Idaho Official Causes Uproar After Boasting Of Killing An Entire Baboon Family

Fish and Game commissioner Blake Fischer killed an entire family of baboons and sent a photo of the kill to friends.

Idaho Fish and Game commissioner Blake Fischer found himself in the midst of a social media firestorm after images of the baboon family he killed during a hunt in Africa became public, according to The Washington Post.

The issue came to light after Fischer sent photos of his hunt to friends and colleagues, bragging about the baboon family kill, along with a leopard, giraffe, impala and waterbuck.

> Squatting amid loose red dirt and rocks, Blake Fischer posed for a picture, a triumphant grin stretching across his face. Arranged in front of him, resembling a macabre family picture, are the bodies of four baboons. The smallest one’s head is lolled back, its mouth slightly agape. Crimson blood stains its abdomen. A quiver of arrows is in the foreground.

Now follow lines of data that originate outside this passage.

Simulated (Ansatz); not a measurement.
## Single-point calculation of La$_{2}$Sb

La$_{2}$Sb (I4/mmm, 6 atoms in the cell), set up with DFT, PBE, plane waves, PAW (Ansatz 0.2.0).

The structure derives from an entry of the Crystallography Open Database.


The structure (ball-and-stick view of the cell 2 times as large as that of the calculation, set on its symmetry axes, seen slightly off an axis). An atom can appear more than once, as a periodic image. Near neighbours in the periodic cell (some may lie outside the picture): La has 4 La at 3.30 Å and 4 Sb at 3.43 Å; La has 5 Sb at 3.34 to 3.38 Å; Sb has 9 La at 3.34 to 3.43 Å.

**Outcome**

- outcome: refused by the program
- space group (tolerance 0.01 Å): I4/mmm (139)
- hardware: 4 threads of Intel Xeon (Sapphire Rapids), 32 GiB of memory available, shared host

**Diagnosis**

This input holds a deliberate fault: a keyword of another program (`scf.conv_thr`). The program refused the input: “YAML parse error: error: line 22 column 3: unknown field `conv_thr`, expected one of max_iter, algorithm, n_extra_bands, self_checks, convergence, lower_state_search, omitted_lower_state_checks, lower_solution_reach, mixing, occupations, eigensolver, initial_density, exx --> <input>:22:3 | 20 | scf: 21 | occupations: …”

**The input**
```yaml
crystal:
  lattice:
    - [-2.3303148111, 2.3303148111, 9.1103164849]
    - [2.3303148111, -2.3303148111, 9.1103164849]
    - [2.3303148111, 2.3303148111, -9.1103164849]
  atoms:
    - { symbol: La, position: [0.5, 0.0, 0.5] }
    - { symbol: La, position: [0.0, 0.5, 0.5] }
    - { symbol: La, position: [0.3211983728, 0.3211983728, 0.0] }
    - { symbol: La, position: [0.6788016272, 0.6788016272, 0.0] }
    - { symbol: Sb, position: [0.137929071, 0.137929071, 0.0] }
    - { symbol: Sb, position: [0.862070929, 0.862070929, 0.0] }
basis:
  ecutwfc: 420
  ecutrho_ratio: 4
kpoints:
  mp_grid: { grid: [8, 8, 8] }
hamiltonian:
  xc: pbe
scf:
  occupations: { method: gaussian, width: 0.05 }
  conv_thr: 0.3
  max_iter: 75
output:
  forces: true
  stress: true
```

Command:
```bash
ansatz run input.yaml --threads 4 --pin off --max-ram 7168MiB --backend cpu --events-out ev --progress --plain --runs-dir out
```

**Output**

> “Fellas,” Fischer wrote in the Sept. 17 email, according to the Idaho State Journal, “I have been back for a week, but have been hunting and trying to get caught up. Anyways, my wife and I went to Namibia for a week . . . first she wanted to watch me and ‘get a feel’ of Africa . . . so I shot a whole family of baboons. I think she got the idea quick.”

Several recipients of the email — some of whom are former Fish and Game commissioners themselves — were concerned by it:

> “They killed a whole family, including small baboons, and I think that’s revolting,” former commissioner Keith Stonebraker told the Statesman. “… It just puts a bad light on us.”

The Post said at least three former commissioners called on Fischer to resign, and one — Fred Trevey, who served as a commissioner for eight years — laid out his case in a lengthy email, urging Fischer to “take responsibility and resign, sooner rather than later.”

> “My reaction to the photo and accompanying text of you smiling and holding a ‘family’ of primates you killed, dismays and disappoints me,” Trevey wrote. “I have a difficult time understanding how a person privileged to be an Idaho Fish and Game Commissioner can view such an action as sportsmanlike and an example to others.”

> Though it is legal to hunt baboons in Africa, Trevey wrote “legal does not make it right.” According to the Idaho State Journal, Trevey’s email included a reference to a hunting manual endorsed by the state’s Department of Fish and Game, which states that hunters should “refrain from taking photographs of the kill and from vividly describing the kill within earshot of non-hunters.”

> “Your poor judgement has unnecessarily put the institution’s credibility, and hunting in general, at risk in a blink of an eye,” he wrote.

For his part, Fischer believes he did nothing wrong, though he did apologize for emailing the photo to people.

> “I didn’t do anything illegal,” he said. “I didn’t do anything unethical. I didn’t do anything immoral. … I look at the way Idaho’s Fish and Game statute says we’re supposed to manage all animals for Idaho, and any surplus of animals we have we manage through hunting, fishing and trapping. Africa does the same thing.”

Fischer said he received a list of animals that could be hunted, some of which required a trophy fee, according to the Statesman. “Baboons are free,” Fischer said.

Fish and Game commissioners are appointed by the governor, but Gov. C.L. “Butch” Otter (R) has yet to speak publicly to the issue

> Jon Hanian, a spokesman for the governor’s office, told the Statesman that Otter is aware of the email.

> “It’s fair to say the governor is concerned about it,” Hanian said, adding that Otter has seen the pictures. “We’re looking into it.”